Far North Mayor Wayne Brown says the Government needs to lift its game "big time" if it wants a slice of one of the world's biggest industries.
Mr Brown has just returned from the world's largest mining conference, where he said New Zealand was completely outgunned by Greenland, Mali and Afghanistan - let alone big mining nations like Australia, Canada and the US.
The five-day Prospectors and Developers Association of Canada conference in Toronto drew more than 30,000 delegates and 1200 exhibitors, yet New Zealand's stand was tiny.
Three "relatively junior" staff from NZ Petroleum and Minerals attended along with two geologists from GNS Science, one of whom gave lectures on New Zealand and Northland. Mr Brown said he was the only Northlander present and Glass Earth the only Kiwi company. NZ Trade and Enterprise did not attend, nor did new Energy and Resources Minister Simon Bridges.
"If our government wishes to be serious about mining, it will need to lift its game big time," he said.
Mr Brown wrote in a report on the conference that New Zealand had some advantages, such as stable government and appealing lifestyle, but was simply not on the global investment radar.
New Zealand could take lessons from Canada,where earth sciences were part of the school curriculum. It was worth noting that mining was the biggest employer of Canadian First Nations people, who made up 40 per cent of the mining workforce and were moving up through the industry via training and partnership.
New Zealand should send a minister to future conferences along with leaders from Northland, Taranaki and Westland and staff from the new Ministry of Business, Innovation and Employment.
The Government also needed to commit real support to deal with protesters. The withdrawal of Brazilian multinational Petrobras from oil exploration off East Cape "sent a very bad message", he said.

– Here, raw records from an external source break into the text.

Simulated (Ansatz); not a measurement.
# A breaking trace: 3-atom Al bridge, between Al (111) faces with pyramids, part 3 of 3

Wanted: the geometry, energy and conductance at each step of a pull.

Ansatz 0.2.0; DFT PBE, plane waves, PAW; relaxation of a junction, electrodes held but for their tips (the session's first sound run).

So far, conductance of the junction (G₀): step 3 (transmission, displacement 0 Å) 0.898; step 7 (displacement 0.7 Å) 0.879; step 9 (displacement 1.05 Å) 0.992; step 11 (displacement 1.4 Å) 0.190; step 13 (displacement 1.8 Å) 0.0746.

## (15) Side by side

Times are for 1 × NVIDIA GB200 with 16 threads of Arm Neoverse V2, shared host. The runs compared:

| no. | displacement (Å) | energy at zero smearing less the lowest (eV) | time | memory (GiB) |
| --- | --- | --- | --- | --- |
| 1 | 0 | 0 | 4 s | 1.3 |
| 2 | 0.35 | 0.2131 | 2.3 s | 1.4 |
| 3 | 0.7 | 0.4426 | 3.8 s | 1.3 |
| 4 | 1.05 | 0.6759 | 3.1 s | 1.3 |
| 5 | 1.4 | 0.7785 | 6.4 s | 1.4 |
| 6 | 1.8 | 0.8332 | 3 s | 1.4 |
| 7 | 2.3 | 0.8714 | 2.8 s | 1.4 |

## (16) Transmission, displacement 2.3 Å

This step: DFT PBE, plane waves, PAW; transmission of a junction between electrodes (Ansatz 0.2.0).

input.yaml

"The public at large, especially urban dwellers, need to be informed of mining's place in modern society. Most city folk get their mining info from Lucy Lawless rather than whoever is the minister."
In January councillors turned down Mr Brown's request to contribute $3000 towards the $9000 cost of the trip. The mayor had proposed splitting the cost between the council, the Northland Economic Advisory Group and himself, but councillors were concerned about a conflict of interest because Mr Brown had recently taken a 5 per cent stake in a new minerals company.